Another issue is the purpose of the dataset. One might reasonably argue that ImageNet isn’t supposed to be used for classifying pictures of humans. The most common 1000-class subset of ImageNet has three “people” categories (scuba diver, bride/groom, and baseball player), though the entire dataset has 2,832 such categories. The Excavating AI website explored some of these:

ImageNet contains 2,833 subcategories under the top-level category “Person.” The subcategory with the most associated pictures is “gal” (with 1,664 images) followed by “grandfather” (1,662), “dad” (1,643), and chief executive officer (1,614). With these highly populated categories, we can already begin to see the outlines of a worldview. ImageNet classifies people into a huge range of types including race, nationality, profession, economic status, behaviour, character, and even morality. … As we go further into the depths of ImageNet’s Person categories, the classifications of humans within it take a sharp and dark turn. There are categories for Bad Person, Call Girl, Drug Addict, Closet Queen, Convict, Crazy, Failure, Flop, Fucker, Hypocrite, Jezebel, Kleptomaniac, Loser, Melancholic, Nonperson, Pervert, Prima Donna, Schizophrenic, Second-Rater, Spinster, Streetwalker, Stud, Tosser, Unskilled Person, Wanton, Waverer, and Wimp. There are many racist slurs and misogynistic terms.

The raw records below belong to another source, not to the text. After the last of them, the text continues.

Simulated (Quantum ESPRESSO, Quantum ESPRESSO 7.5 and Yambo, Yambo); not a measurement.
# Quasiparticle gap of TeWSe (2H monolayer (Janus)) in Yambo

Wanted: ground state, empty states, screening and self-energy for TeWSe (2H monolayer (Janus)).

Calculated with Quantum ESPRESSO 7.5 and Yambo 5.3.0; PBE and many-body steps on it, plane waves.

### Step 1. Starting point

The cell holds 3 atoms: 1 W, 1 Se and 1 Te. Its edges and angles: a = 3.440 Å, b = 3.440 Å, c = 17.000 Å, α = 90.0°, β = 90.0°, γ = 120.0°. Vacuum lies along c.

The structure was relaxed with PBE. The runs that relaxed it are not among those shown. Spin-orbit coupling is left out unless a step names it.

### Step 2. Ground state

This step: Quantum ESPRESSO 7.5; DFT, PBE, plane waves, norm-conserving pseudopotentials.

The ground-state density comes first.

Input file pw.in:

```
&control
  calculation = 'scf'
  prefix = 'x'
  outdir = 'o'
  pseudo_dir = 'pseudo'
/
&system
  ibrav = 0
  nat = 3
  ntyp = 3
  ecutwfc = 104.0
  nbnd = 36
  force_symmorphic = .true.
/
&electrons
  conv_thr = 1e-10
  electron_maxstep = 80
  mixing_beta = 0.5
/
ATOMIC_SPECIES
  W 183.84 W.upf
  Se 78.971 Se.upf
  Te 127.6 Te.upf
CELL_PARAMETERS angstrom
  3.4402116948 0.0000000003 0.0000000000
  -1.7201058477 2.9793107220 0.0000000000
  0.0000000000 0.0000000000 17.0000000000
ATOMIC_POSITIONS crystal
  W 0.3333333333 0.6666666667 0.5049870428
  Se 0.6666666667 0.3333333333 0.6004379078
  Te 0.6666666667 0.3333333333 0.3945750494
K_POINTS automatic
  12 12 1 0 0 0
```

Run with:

It’s hard to argue that anyone intended for the labels to be such a mess, but when you outsource the labels to Mechanical Turk, what else can one expect? It’s easier to annotate images of objects than humans, and certainly less problematic when crowdsourcing them. I think ImageNet should remove the “person” images entirely and focus on objects, recognizing that their data is not well-suited for classifying humans. Cleaning up the labels is a good idea, but to fix all of the issues in the “person” hierarchy seems like an impossible task, and one that is only tangential to the broader goal of ImageNet.

I’m influenced here by the model cards paper, though ImageNet is a dataset and not a model. To me, it seems like ImageNet shouldn’t be used to train classifiers for images of humans, and that this would be documented in a “limitations” or “intended use” section of a model card or datasheet. Leave that to more specialized, more carefully curated datasets.